To Reach

Esaite - Hagerstown, Maryland
Entered on April 13, 2008

I’m firmly rooted in the belief that the letter A and the number 800 mean a great deal. With two monthes until my seventeenth birthday, I feel anticipation and slight hesistance. I’m now being further sucked into the ages of people who I tilted my head up to and pondered with such awe not so long ago. But, rather than focusing on how insanely old I am and reevaluating myself as a young person whose entry into quasi-adulthood dawns so near, virtually all that I envision is capital letters and numbers.

Isn’t it so unreal that junior year will end in less than two months? I can only clearly recall the first month or so and now. Everything that lies between the beginning and what is now becoming the end is a medley, a blur of readings, problem sets, detailed notes, choices a/b/c/d/e, and papers. Everything feels rushed, so effervescent, and so ephemeral.

In these fast and dynamic times, only a few markers remain permanent. I need a neat line of A’s and a triad of 800’s in order to feel somewhat at ease. Yes, I am more than simply letters and numbers, but I can’t ignore the fact that I need these stats in order to even have a chance of admittance to some of the schools I aspire to. Nothing hinders me from achieving these goals, of course, but my own self-resistance and self-doubt.

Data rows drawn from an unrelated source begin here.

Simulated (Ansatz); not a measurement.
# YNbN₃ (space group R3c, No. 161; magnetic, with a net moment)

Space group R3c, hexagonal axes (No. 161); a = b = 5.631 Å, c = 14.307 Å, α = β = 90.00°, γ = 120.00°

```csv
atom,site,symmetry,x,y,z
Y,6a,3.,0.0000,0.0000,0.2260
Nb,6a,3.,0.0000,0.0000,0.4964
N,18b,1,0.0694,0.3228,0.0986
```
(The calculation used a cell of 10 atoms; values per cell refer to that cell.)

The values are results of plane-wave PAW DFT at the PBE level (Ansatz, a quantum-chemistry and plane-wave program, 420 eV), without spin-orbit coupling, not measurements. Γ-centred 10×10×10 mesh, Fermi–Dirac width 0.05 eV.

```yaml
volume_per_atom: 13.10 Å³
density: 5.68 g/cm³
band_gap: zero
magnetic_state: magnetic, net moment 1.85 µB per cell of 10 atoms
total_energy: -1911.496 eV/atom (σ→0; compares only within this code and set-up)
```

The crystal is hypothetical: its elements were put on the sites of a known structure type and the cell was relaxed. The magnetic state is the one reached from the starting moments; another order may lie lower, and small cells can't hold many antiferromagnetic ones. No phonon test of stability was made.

I second guess myself once I’ve bubbled in. I painstakingly read every writing prompt and write every timed essay until my teacher literally pulls the papers from my cold hands. I take miniscule notes on countless sheets and scraps of paper. I calculate what percent A I need in order to move my final average grade for the class to a 95 percent.

I know others are in the same frantically swaying boat lost in a tempest as I am. How could we not be? Several articles proclaim, “Record High Number of Applicants,” “Painfully Low Admittance Rate,” and “Isn’t Valedictorian Good Enough?” I, by wonderful chance, happen to be in the largest high school class in American history. The sea of us that will apply to college will apply literally in droves, some choosing seven, others choosing fourteen. Acceptance this year and next year to any college will undoubtedly be something worth being very proud of and grateful for. If the following words, ‘We regret to inform you . . .’ don’t haunt rising seniors in the comforts of their homes, everything and anything that relates to college and acceptance will pervasively arise in discussions with childhood friends in school.

Until those vinyl application packages leave my hands, I will be in a state of vehement and meticulous study all the while attempting to tightly schedule ‘finding’ myself as I quickly reach young adulthood.